In a world where every Yes actually means No – and where every “I'll talk to you later” means “You'll never ever see me again, if I can help it” – maybe the most honest thing in the world is a (heterosexual) woman's shameless look of lust and attraction towards a handsome young man.

And yet: another decade, another coming-of-age ritual, another handsome young man that surfaces in society. Another year, another conference, another merry-go-round. Is there anything new under the sun?

And these women and men are growing old, even as we speak in this pocket of stillness. Dead skin-flake by dead skin-flake, stray hair by stray hair, these creatures of fragile flesh, and brittle bones, are falling apart – crumbling, decaying. Who is to say that the Egyptians – who had built the magnificent pyramids – did not dine in more opulence in their ballrooms, did not have more kinky exchanges in their bedrooms?

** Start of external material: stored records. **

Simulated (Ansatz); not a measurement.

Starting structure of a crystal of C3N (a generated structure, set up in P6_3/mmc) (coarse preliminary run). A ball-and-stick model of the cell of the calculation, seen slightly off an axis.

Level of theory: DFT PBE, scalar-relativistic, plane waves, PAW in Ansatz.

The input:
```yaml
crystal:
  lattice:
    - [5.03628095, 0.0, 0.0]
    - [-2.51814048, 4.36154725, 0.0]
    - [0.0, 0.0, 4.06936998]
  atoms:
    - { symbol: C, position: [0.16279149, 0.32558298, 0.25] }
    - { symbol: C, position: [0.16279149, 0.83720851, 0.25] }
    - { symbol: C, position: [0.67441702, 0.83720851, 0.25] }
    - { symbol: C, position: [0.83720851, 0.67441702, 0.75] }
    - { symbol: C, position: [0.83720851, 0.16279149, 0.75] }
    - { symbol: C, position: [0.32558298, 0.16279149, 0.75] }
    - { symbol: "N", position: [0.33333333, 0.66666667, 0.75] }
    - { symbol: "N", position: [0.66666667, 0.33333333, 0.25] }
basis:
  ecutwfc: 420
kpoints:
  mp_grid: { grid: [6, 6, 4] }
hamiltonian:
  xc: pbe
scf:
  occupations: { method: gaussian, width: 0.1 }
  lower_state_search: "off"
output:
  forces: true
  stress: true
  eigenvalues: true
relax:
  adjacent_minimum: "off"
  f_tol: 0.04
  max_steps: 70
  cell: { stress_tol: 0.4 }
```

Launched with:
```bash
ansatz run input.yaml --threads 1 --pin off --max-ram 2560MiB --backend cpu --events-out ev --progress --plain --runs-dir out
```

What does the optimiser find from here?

Somewhere out there, even now, in a tropical rainforest, a frog is having sex with another frog. And, at the same time, in a porcine farm, a young male swine is grinding his genitals against the unprotesting flesh of a certain older female pig, which had given birth to him (excruciatingly so), not too many full-moons ago.

A fly is dying after giving birth to a brood of younger flies, who, in turn, are eager and ready to lay their eggs in the rotting flesh of yet another scarred survivor of a nuclear bomb.

This is Nature – the strange, breathtaking, horrible beauty of this planet, ever being crushed under the weight of volcanic eruptions, earthquakes and Category-5 typhoons.

As the Qoheleth says in the Holy Bible:

I said to myself, “As for the sons of men, God tests them so that they may see for themselves that they are but beasts.” For the fates of both men and beasts are the same: As one dies, so dies the other—they all have the same breath. Man has no advantage over the animals, since everything is futile. All go to one place; all come from dust, and all return to dust.

Who knows if the spirit of man rises upward and the spirit of the animal descends into the earth? I have seen that there is nothing better for a man than to enjoy his work, because that is his lot. For who can bring him to see what will come after him?

(source: Book of Ecclesiastes, Chapter 3, verses 18 to 22, Berean Bible).

What remains for me to do? To enjoy the happiness that God Almighty has granted to me, as my inheritance. I am filled with emotions of peace, shalom and gratefulness, which is impossibly beyond the imagination of my younger self, whether that was a ten-years-ago version of me, or a twenty-years-ago version.

Don't worry, younger me. The world may be messed up, but I have Almighty God who helps me regulate my emotions – He is a sure and steadfast anchor for my soul. An anchor of unfailing hope. Thanks be to King Jesus Christ, who remains alive and active even today, 2024 years after his birth (he was born in the region that we modern people call the Middle East).

And he will remain alive and active, two million years into the future. I have faith in His immortality. Amen.